The actual time lost should be computed from the date the cargo was laden, and not,, as libelant contends, from the date of the contract. The actual delay was some 60> *537days, and not 4 months. The contract or freight engagement did not stipulate for a specific date of arrival for the steamer to take the cargo, nor for a date of delivery in Bremen. Moreover, in anticipation of its arrival on May 6th or 7th, the libelant did not protest or complain, but, on the contrary, ■delivered the cargo to the agent as aforesaid ■on April 30th,'accepting a custody bill of lading, -which issues before a vessel arrives in port and allows 3 weeks for actual shipment on board, so that no eause of complaint arose actually until the full cargó was loaded. There was no other delay in port during the loading, except that 2 or 3 days were lost restowing some of the cargo on account of a change in the order of calling at foreign ports. All of the delay subsequent to May 25th was due directly to the machinists’ strike, which lasted some 55 days, and which, plus the 13 days consumed in finishing repairs, made a total of some 68 days, or a little more than 2 months. If the Newburgh had sailed on May 26th, she would have arrived in Bremen about June 20th, instead ■of arriving, as she did, on August 26th, when she had consumed 24 days, or about the usual time, in transit.
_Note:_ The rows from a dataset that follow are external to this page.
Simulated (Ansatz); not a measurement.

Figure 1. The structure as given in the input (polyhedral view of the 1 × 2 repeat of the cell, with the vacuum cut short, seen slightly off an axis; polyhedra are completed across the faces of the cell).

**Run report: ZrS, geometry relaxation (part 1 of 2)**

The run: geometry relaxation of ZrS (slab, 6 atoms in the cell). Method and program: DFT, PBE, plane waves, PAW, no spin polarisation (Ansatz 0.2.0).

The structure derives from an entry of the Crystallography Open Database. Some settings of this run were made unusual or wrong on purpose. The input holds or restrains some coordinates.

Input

It is settled law that, where no time is specified in a contract for carriage by sea, there is an implied obligation or warranty that the shipowner will make delivery within a reasonable time, measured by the period of transit, and also that his obligation is to provide a vessel to perform that contract within a reasonable time. He is liable in damages for a failure to do so, unless excused by some term of his contract or some principle of law. Robert Cohn et al. v. U. S. Shipping Board Emergency Fleet Corporation (C. C. A.) 20 F.(2d) 56; The Gordon Campbell (D. C.) 141 F. 435; The Indrapura (D. C.) 171 F. 929; The Prussia (D. C.) 100 F. 484.

The evidence in this case shows, as already stated, that the Newburgh left Norfolk in a seaworthy condition, but that engine trouble developed en route to New Orleans, such as necessitated repairs before she could commence the contemplated voyage from New Orleans to Bremen; the duty being imposed upon the owner by implication under the contract for carriage by sea to put her engine and machinery in efficient, seaworthy condition before beginning a voyage. The Caledonia, 157 U. S. 125, 15 S. Ct. 537, 39 L. Ed. 644.

The evidence further shows that these necessary repairs could have been made while the vessel was loading cargo in port; that they were diligently undertaken, and could have been finished with little, if any, delay had the strike of the machinists not occurred; that the cotton had already been loaded when the strike began; that the ship could not be moved to another port for repairs, nor could the cotton be unladened and reshipped, because of threatened sympathetic strikes by machinists in other Gulf ports, and also by the longshoremen here; so that the shipowner was helpless under the circumstances, . and guilty of no negligence, even though the repairs were undertáken with knowledge of an impending strike.

The question for decision, therefore, is whether or not the exceptions in the contract of carriage protect the shipowner against the delay which resulted directly from the strike. The pertinent clause in the contract of affreightment is as follows: “This contract is made upon the express conditions that it is subject to all the clauses and conditions in the ocean bill of lading used by the particular vessel on which the goods go forward, which' bill of lading is made a part of this contract, and copy of same bill will be furnished on application.”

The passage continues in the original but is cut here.